Parenting skills and how we interact with each other is so very important. How can we possibly expect a child to go to sleep on time, when they’ve spent the whole evening alone, watching television or playing computer games on phones or tablets. It’s just not going to happen. It’s useful to watch the short video in this piece.
“I couldn’t help wondering why the stuff that mother needed to ‘get done,’ couldn’t have been a task, carried out, after the child was in bed. Self-centeredness is never going to be a useful trait in parents.”
What we can also learn from this is, the action of leaving children alone to entertain themselves, is teaching them that there’s value in self-centeredness (never confuse this with selfishness, we can selfishly enjoy each others company).

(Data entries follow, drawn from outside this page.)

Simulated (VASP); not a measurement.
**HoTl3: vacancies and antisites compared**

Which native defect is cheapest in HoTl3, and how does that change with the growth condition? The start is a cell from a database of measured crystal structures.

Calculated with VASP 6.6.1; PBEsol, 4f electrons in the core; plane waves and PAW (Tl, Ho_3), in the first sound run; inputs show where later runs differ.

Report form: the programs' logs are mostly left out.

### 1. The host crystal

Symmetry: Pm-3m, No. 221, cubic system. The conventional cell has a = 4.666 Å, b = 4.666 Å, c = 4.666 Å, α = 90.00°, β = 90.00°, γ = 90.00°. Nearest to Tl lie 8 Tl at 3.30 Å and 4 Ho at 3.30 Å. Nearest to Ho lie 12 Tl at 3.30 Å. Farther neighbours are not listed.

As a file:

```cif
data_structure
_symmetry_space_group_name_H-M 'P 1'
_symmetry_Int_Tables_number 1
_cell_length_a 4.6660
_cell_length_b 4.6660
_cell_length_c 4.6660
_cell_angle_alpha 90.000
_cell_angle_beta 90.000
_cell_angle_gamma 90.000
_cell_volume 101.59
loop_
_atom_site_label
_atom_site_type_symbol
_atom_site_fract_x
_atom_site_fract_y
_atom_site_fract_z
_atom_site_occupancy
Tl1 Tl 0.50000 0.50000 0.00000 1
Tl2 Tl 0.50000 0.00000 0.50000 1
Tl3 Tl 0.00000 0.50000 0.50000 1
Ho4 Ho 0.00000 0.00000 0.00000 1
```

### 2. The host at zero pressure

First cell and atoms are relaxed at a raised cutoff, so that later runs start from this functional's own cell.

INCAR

Mother is teaching her daughter to value self-centeredness through her own attitude. There is NO value in being self-centered. Spend time with children, even if they’re playing on a computer. Interact with them whilst they play.
“A child will never understand that self-centeredness creates neediness. The child is unable to verbalise these needs and ask for your company. Their behaviour simply demands it. A parent must understand this. In this example, all the child will do is see bed time, as quality time with mum and dad. The rest of the time mother and father are being self-centered in their actions and attitude.”
When parents leave children to just get on with it on their own – so they can ‘get stuff done’ – loneliness sets in. I believe loneliness in our children is a bigger problem than we realise. Interaction with others is the cure for loneliness and teaches us about ourselves. Self-awareness, as some might teach us, never comes from being alone. No, it comes from healthy interaction with others.
In an ideal world children should never be left alone. Attentive, loving parents, who set appropriate boundaries and rules for children, raise grounded and healthy adults. A computer game or television teaches us something about ourselves, yet we must ask, exactly what? What are we being taught? What behaviour do we expect from our children, when they’re lonely, having only the illusion of company, created through tablets, phones or television?
I could weep whilst watching this video, because what I see, is a lonely child getting the attention she deserves through being unruly, and out of control. In a real loving world, that isn’t the fantasy we’re taught (that children can be left to their own devises) parents would understand how much time they truly need to spend with their children.
We’re all so busy though aren’t we? So how can we make time for children when we simply don’t have it? Well, there needs to be a clear understanding of what children actually need, and then a plan in place for how we can provide that, before, we have them.
Sound to simplistic?
Probably, however, if we continue to fail in our duty to properly love our children, the issue of de-evolution stands a greater chance of becoming reality. Artificial Intelligence taking over the world, may not linger in the realms of science fiction for ever. It is in fact already becoming a genuine fear many academics have begun to express. If we don’t realise and act now, failures in parenting and how we love, will grow to be the start of our demise.